The PEOPLE of the State of New York, Respondent, v. Randall JOHN, Defendant–Appellant.

The People of the State of New York, Respondent, v. Levon Pratt, Defendant–Appellant.

Decided: November 17, 2011

GONZALEZ, P.J., TOM, CATTERSON, RICHTER, ROMÁN, JJ. Richard M. Greenberg, Office of the Appellate Defender, New York (Anastasia Heeger of counsel), for Randall John, appellant. Robert S. Dean, Center for Appellate Litigation, New York (Amanda Rolat of counsel), for Levon Pratt, appellant. Levon Pratt, appellant pro se. Cyrus R. Vance, Jr., District Attorney, New York (Christopher P. Marinelli of counsel), for respondent.

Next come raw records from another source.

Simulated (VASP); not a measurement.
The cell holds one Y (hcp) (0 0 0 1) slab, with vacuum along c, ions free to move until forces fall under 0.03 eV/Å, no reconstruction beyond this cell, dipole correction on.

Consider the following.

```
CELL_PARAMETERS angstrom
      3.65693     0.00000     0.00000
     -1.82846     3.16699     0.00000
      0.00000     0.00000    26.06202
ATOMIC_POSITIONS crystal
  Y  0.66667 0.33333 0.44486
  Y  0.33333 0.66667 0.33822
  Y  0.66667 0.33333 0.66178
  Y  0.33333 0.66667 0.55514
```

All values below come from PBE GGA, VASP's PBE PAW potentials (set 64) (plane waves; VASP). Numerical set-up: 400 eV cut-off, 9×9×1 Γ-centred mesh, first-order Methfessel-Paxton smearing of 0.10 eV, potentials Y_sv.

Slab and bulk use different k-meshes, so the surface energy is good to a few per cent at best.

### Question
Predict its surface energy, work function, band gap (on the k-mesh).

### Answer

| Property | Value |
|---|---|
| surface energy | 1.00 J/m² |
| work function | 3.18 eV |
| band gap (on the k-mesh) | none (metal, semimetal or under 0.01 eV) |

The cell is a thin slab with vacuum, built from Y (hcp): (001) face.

Judgments, Supreme Court, New York County (John Cataldo, J.), rendered July 9, 2009, convicting defendants, after a jury trial, of robbery in the first and robbery second degrees, criminal possession of a weapon in the second degree (two counts) and criminal possession of a marijuana in the fifth degree, and sentencing defendant John to an aggregate term of 15 years, and sentencing defendant Pratt, as a second violent felony offender, to an aggregate term of 15 years, unanimously affirmed.

The court properly declined to suppress identification testimony.   The prompt showup was part of an unbroken chain of exigent events (see People v. Serrano, 219 A.D.2d 508, 631 N.Y.S.2d 340 [1995] ).   Immediately after the robbery, the identifying witness pointed out the car in which his assailants were fleeing.   The police pursued the car, stopped it, arrested defendants, and conducted a showup.

The overall effect of the allegedly suggestive circumstances was not significantly greater than what is inherent in any showup (see People v. Gatling, 38 A.D.3d 239, 240, 831 N.Y.S.2d 157 [2007], lv. denied 9 N.Y.3d 865, 840 N.Y.S.2d 894, 872 N.E.2d 1200 [2007] ).   Even assuming that the facts relating to the showup were as the officer testified on cross-examination rather than as he testified on direct and redirect examination, the showup was not unduly suggestive.  “[T]he witness, using his common sense, could have discerned that the likely reason for the prompt arrest was that the police had located the getaway car” (People v. Stewart, 257 A.D.2d 442, 443, 683 N.Y.S.2d 522 [1999], lv. denied 93 N.Y.2d 902, 689 N.Y.S.2d 714, 711 N.E.2d 990 [1999] ), and arrested the men whom the witness had described.   Accordingly, even if the officer gave the witness unnecessary information about the circumstances of the arrest, it was information the witness would have expected.

The court's Sandoval ruling regarding defendant Pratt balanced the appropriate factors and was a proper exercise of discretion (see People v. Hayes, 97 N.Y.2d 203, 738 N.Y.S.2d 663, 764 N.E.2d 963 [2002];  People v. Walker, 83 N.Y.2d 455, 458–459, 611 N.Y.S.2d 118, 633 N.E.2d 472 [1994];  People v. Pavao, 59 N.Y.2d 282, 292, 464 N.Y.S.2d 458, 451 N.E.2d 216 [1983] ).   The court minimized any potential prejudice when it precluded almost all inquiry into the underlying facts of Pratt's prior convictions.

The other evidentiary rulings challenged by defendants were proper exercises of discretion.   In any event, any error regarding either or both rulings was harmless in light of the overwhelming evidence of guilt (see People v. Crimmins, 36 N.Y.2d 230, 367 N.Y.S.2d 213, 326 N.E.2d 787 [1975] ).

We perceive no basis for reducing the sentences.

We have considered and rejected defendant Pratt's pro se claims.